Volume 22, Number 3/4
Table of Contents
Harvesting and Repurposing Metadata from Web of Science to an Institutional Repository Using Web Services
This article describes the workflow used to ingest faculty publication citations into a Digital Commons platform Institutional Repository, by repurposing metadata harvested from the Web of Science using web services. This approach, along with a workflow, were developed to improve the populating process for the IR. Improving upon the previous manual process, this approach automates most of the collecting and ingesting process and greatly improves ingesting efficiency. A discussion of the benefits and limitations of the new approach is also provided.
One of the core functions of an institutional repository (IR) is to collect, preserve, and promote faculty research output. Most importantly, an IR provides access to alternative formats (pre-prints or post-prints) of research content for people who can't afford subscriptions or have a limited capacity to access the research output. The manual process of collecting and ingesting metadata into an IR is time-consuming, especially for an institution with a large number of faculty but very thin IR staffing.
In 2007, the University of Massachusetts Amherst's W.E.B. Du Bois Library established its IR, ScholarWorks@UMassAmherst, using Digital Commons (an IR hosting platform) from Berkeley Electronic Press (bepress), for archiving a broad range of scholarly output including faculty research, theses and dissertations, working papers, technical reports, books and more. The process that was developed to collect faculty scholarship shown in Figure 1 below, is similar to that developed by many other institutions.
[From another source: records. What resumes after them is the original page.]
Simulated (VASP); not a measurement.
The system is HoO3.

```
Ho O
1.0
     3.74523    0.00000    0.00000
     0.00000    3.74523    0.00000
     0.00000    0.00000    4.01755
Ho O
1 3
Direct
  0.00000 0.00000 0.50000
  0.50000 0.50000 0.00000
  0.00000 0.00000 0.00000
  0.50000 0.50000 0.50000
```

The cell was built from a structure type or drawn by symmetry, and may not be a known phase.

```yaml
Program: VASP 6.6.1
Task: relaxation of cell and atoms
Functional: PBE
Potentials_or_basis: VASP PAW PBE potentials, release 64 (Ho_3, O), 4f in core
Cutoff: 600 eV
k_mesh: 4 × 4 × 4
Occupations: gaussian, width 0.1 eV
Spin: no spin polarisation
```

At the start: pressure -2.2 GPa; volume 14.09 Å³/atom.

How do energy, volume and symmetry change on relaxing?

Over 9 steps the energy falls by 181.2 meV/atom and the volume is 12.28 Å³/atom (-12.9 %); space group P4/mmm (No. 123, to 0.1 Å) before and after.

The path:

Figure 1: IR Content Process Flow Chart
First, the faculty's CV is collected. Then the publisher's copyright for each citation on the CV is checked. Subscription databases and open access subject repositories are searched in order to find a copy of the article to archive. If a copy is not available, a subject liaison requests one from the faculty member. After obtaining the citation and the full-text, the records are manually entered into the IR. The entire process is primarily manual, which presents staff workload challenges for libraries when populating an IR. The UMass Amherst library recognized that automation of collection and ingest was key to improving efficiency.
While working as a member of the Scholarly Communication Office at UMass Amherst, the author developed a new approach to collecting and ingesting the faculty publication citations, using open source tools. Although the approach only applies to the last step in the ingest process (see Figure 2 below), the efficiency of the entire process was significantly improved.
This article is based on a presentation made by the author at the Library Information Technology Association (LITA) program held during 2015 ALA Annual Conference. Although the work was done in 2010, the approach remains relevant and useful in current practice. Although the approach and the workflow described were developed for IRs using the Digital Commons platform, it can be easily adapted for repositories created on other platforms such as DSpace or Eprint.1
2 Process for Harvesting and Ingest Citations
Before beginning the harvesting and ingest process, the first step is to connect web services from local servers to the Web of Science (WOS) server, which is the core technology used by ScholarWorks@UMassAmherst for automating the harvesting and ingesting process. In order to use the web services from WOS, an institution must have WOS membership or a subscription. The web services setup only needs to be done once. After the setup is completed, the ingesting process or workflow is fairly straightforward, including building connections, harvesting (using web services), transforming metadata harvested from Web of Science, and batch ingesting into the repository. Figure 2 illustrates the workflow.
Figure 2: Harvesting and Ingesting Workflow Chart
The process described below uses SoapUI, an open source web services tool, and Notepad++, an open source XML editing tool, both of which can be downloaded and installed for free.
2.2 Set up Web of Science (WOS) Web Services
The Web of Science's documentation describes its Web Service as "a program that allows two computer systems to interact over a network. The Web of Science Web Services allows a customer's system to request information from Web of Science Core Collection and returns a limited set of data to the requesting system."2
Web Services was used to batch extract data from WOS in a web services tool, SoapUI. Web of Science makes available Web of Knowledge Web Services Lite V.3.03, a document that explains what web services they offer, the detailed operations, and the data (metadata fields) retrieved from Web of Science.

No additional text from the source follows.